Gillibrand on mental health

Sen. Kirsten E. Gillibrand on Tuesday released a plan intended to boost mental health care services, as the subject receives renewed attention in the wake of the recent shootings in Texas and Ohio.

She called for an expansion of community health centers that provide mental and behavioral health care, and she said she would work to combat “implicit biases” in mental health care that disadvantage people of color and other “harmed” communities.

“If we truly believe that health care is a right and not a privilege, then access to quality mental health treatments cannot be up for debate,” the New York Democrat said in a Medium post. “It’s time for mental health to be taken as seriously as physical health.”

Ms. Gillibrand vowed to expand school-based mental health care treatment, expand access to mental and behavioral health care for rural Americans, and invest further in suicide prevention efforts for young people and the LGBTQ community.

Ms. Gillibrand also said she would work to ensure proper reimbursement rates for “non-traditional” treatment and prevention methods, such as connecting people seeking treatment with a peer familiar with their background.

She also wants to address the link between mental health and the epidemic of opioid addiction in the country through efforts such as a grant program for family support services, and incentives for specialized training in which health providers could opt for alternative pain management treatments.

Castro on animal welfare

Former Housing Secretary Julian Castro on Monday introduced a wide-ranging animal welfare proposal that would make animal cruelty a federal crime and ban the import of “big-game trophies,” among other priorities.

Mr. Castro wants to end lethal methods of animal control through a new $40 million grant program to local governments. He would increase the federal role in policing dog breeders and more rigorously enforce federal animal welfare laws his campaign says the Trump administration has sought to undercut.

Mr. Castro said President Trump doesn’t care about animals and has put “corporate profits over living creatures.”

“This groundbreaking plan will improve the treatment of animals around the country and the world, and undo Donald Trump’s damage,” he said.

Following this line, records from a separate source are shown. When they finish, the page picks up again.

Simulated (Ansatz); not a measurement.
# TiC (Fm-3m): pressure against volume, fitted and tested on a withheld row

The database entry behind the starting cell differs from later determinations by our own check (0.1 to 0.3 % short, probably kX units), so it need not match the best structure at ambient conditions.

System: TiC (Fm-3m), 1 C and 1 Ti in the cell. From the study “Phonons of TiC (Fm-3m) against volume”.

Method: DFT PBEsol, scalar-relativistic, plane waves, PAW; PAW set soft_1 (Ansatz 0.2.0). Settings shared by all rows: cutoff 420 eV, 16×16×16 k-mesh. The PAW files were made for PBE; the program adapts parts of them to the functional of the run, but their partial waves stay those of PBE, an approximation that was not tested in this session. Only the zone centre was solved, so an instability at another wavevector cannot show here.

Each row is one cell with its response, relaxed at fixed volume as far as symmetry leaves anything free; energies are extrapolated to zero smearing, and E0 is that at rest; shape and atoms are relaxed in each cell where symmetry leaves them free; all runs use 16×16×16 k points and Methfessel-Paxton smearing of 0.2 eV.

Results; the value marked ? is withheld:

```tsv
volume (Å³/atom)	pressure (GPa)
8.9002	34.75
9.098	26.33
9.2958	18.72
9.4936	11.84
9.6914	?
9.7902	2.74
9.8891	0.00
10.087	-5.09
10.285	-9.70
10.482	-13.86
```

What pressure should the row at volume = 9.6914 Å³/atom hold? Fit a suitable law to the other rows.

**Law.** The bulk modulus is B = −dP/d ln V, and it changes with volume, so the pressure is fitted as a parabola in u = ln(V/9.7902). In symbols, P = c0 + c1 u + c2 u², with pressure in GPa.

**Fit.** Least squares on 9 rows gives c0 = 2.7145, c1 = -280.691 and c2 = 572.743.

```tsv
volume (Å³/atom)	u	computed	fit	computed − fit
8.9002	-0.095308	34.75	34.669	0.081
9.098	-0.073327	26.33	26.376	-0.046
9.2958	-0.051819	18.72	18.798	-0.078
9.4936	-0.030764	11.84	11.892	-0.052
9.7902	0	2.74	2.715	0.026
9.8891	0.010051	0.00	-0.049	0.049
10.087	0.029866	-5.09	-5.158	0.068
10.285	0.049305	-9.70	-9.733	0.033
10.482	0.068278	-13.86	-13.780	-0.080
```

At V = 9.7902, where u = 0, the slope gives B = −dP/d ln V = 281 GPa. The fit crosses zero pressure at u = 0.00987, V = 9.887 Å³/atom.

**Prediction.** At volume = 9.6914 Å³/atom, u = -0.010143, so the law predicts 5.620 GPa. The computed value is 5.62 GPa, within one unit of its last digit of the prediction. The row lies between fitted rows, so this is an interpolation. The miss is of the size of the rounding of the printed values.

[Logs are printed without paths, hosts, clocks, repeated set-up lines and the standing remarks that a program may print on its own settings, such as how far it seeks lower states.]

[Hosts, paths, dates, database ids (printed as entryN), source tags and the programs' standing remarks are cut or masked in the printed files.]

His plan would prohibit the testing of cosmetic products on animals, ban unlicensed private ownership of “big cats” such as lions and tigers, and permanently ban horse slaughter for human consumption — a frequent point of contention in annual spending bills Congress passes.

Mr. Castro also envisions higher federal standards for animal welfare in farms and expanding rights of whistle-blowers to encourage them to report bad actors.